“When I park the car at the factory, there’s a piece of gaffer tape they’ve put on the floor, I’ve got to walk from the gaffer tape all the way through to my office without talking to anyone at all. Apparently I keep interfering.”
That’s one approach an Australian family business has recently resorted to, to deal with the sticky issue of transition in the family company. And, Robin Buckham, CEO of the Family Business Australia hears plenty of similar war stories.
Business challenges vary, but in a family business, communication issues sit at the heart of many problems, and the solution says Buckham, lies in establishing governance mechanisms that allow for greater agreement and communication.
Vision and the Prince Charles problem
“There’s what we call the Prince Charles problem,” she explains. Different generations are ready with a new vision, doing things online, taking the business into China, for example, but they feel held up by the generation before them, a generation that were the entrepreneurs but are now luddites.”
“Family businesses need an agreed vision. And many of our members find that the value is as much in having the conversation and creating the vision as it is in the statement itself.”
Family businesses need an agreed vision. And many of our members find that the value is as much in having the conversation and creating the vision as it is in the statement itself.
There are 480,000 family businesses in Australia ranging from the local corner store to the Rinehart family’s Hancock Prospecting. They are a cornerstone of Australia’s economic development and employment base.

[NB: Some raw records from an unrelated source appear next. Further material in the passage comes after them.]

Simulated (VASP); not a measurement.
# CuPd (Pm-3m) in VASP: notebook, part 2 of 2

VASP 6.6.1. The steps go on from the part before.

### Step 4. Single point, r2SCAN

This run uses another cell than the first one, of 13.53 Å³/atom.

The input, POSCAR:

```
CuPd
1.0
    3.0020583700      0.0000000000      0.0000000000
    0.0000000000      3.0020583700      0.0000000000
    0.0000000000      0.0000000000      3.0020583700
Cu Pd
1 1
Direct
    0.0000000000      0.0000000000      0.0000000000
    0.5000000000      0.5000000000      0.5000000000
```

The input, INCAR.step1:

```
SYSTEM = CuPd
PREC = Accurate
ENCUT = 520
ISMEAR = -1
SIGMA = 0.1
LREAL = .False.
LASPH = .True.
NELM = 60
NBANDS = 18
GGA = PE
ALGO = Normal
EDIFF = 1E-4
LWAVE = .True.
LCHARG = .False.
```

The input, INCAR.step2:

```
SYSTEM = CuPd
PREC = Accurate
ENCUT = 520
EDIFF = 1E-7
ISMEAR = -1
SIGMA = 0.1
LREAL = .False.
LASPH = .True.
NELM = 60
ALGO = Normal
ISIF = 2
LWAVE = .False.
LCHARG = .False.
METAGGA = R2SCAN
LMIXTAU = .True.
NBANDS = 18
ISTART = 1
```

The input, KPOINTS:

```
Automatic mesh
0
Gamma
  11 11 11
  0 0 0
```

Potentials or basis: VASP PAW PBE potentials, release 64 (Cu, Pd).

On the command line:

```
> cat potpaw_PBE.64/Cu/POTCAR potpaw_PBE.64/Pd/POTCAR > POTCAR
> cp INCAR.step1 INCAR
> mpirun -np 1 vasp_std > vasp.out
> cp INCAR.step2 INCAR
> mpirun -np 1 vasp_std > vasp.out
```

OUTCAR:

The Family Business Survey 2015 produced in partnership between KPMG and The University of South Australia found that 80% of family companies have experienced more conflict over the past 12 months than in the previous 12 months. The survey ranked friction over vision, goals and values as the number one source of conflict.
The elephant in the room that looms largest is the issue of transition: when will it happen, and what will it mean?
Creating a shared vision provides an excuse to bring everyone together to plan for the future and identify the issues before they become a problem. “It’s about naming the values – there’ll be there, even if you don’t like it. Naming the elephant is the first step to dealing with it.,” says Buckham.
In fact, the development of a shared vision for a family business and the associated mission and strategy can be the very thing that distinguishes outstanding family enterprise performance. Research has shown that family businesses outperform public companies on key dimensions such as stock price and return on equity, according to INSEAD’s Wendell International Centre for Family Enterprise.
The clarity a business creates when setting a vision is particularly important when the business includes managers from outside the family. If the family owners are not united, committed, and responsible, managers are constrained in their effectiveness. When owners are clear about their values and the direction, the business’ culture is stronger and this impacts positively on performance.